Great article, I feel the same, kind of a love hate relationship.

I owned an '09 ultra for several years. Coming up on retirement I started thinking, wouldn’t it be nice to have warranty for a worry free retirement. Plus, those M-8 are so smooth and powerful, very little mechanical noise to make you wonder.

Well, 8000km on the new Ultra Limited and guess what, suspected oil transfer. Dealer said according to H-D I needed to ride another 1000km after service and bring it back for them to check.

Tech reported 1700 ml in primary, about 800 more than there should be, leaving less than 300ml in the trans.

Harley paid to install the kit under warranty, I paid for 2 litres of oil, apparently H-D don’t cover the fluids? So, looks like I rode 1000km very low on tranny fluid. Scary part is, what happened for the first 8000km? So much for a worry free ride.

Wayne Glabais
High River, AB, Canada
Thursday, August 12, 2021
Editor Response Keep us posted.
H D. Too many issues straight from factory. $ 50,000 plus for CVO 2020 M8. H-D wants you to spend an extra $1000 to see if you're telling the truth about oil transfer. What a bunch of crapola. Pulling wrenches for 60 plus years. I can tell when oil level isn't correct and where it came from.

Primary over fill by 8 ounces and tranny shy of 8 ounces. DUH! No wonder H-D is going down. Three different touring bikes since 2011. I'm done! Next big touring bike WILL NOT be a Harley. Customer service SUCKS at best.

Calling corporate does no good. They say we stand behind all our dealers and their decisions. OK See Ya.

Firedome 55
Cooper City, FL
Thursday, June 17, 2021
Editor Response I can't fault my 2014 Indian. Haven't done a thing to it. Wait, I put in a new battery about a month ago.
We own a ‘54 panhead, an ‘82 shovel, a rigid Evo and a twin cam. And this article confirms to me why I will never buy another Harley.
If I needed or wanted a new bike I’d definitely look at Indian, the fit and finish is flawless. Much unlike Harley with the crappy welds, ugly cheap foot pegs etc etc.

When I’m old I may even look at a Spyder, which I have ridden and is a blast. Had a Harley trike and hated it, sucked big time.

Needed a new back tire on a road trip on my rigid Evo, went in to a dealer and the parts guy asked what year what model, told him the tire size and his book would not show the model as it’s a custom built rigid. He gave me attitude and said they don’t have it. I went to a Japanese bike dealer, very helpful, didn’t have it but called every dealership of every brand in town to try and find me a tire.

So tell me why I would want to buy another Harley?

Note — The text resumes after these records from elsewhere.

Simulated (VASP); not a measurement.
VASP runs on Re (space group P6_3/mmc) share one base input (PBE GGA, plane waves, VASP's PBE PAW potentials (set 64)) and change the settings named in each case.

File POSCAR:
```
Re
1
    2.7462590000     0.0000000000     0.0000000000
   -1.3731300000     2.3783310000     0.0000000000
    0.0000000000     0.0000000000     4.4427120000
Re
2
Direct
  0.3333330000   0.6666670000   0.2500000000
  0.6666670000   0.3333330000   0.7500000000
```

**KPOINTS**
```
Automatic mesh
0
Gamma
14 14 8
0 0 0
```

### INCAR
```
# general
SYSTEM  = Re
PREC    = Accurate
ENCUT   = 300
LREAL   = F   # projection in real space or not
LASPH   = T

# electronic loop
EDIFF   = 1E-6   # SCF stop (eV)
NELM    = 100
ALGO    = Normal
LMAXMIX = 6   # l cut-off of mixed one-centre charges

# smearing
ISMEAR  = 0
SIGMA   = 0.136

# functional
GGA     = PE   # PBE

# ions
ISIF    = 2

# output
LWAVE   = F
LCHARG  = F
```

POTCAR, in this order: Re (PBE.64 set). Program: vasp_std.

Pay to much, the spend even more to make the thing run right and produce any kind of power.
Never again.

Jack Verburg
Salmon Arm, BC, Canada
Sunday, September 27, 2020
Editor Response Wild, I know this all too well.
Is this problem only related to '19 models? I have a 17 Street Glide one of the first to hit this area. I have never had this problem. Knock on wood!

charlotte, NC
Wednesday, September 23, 2020
Editor Response Great, keep us posted.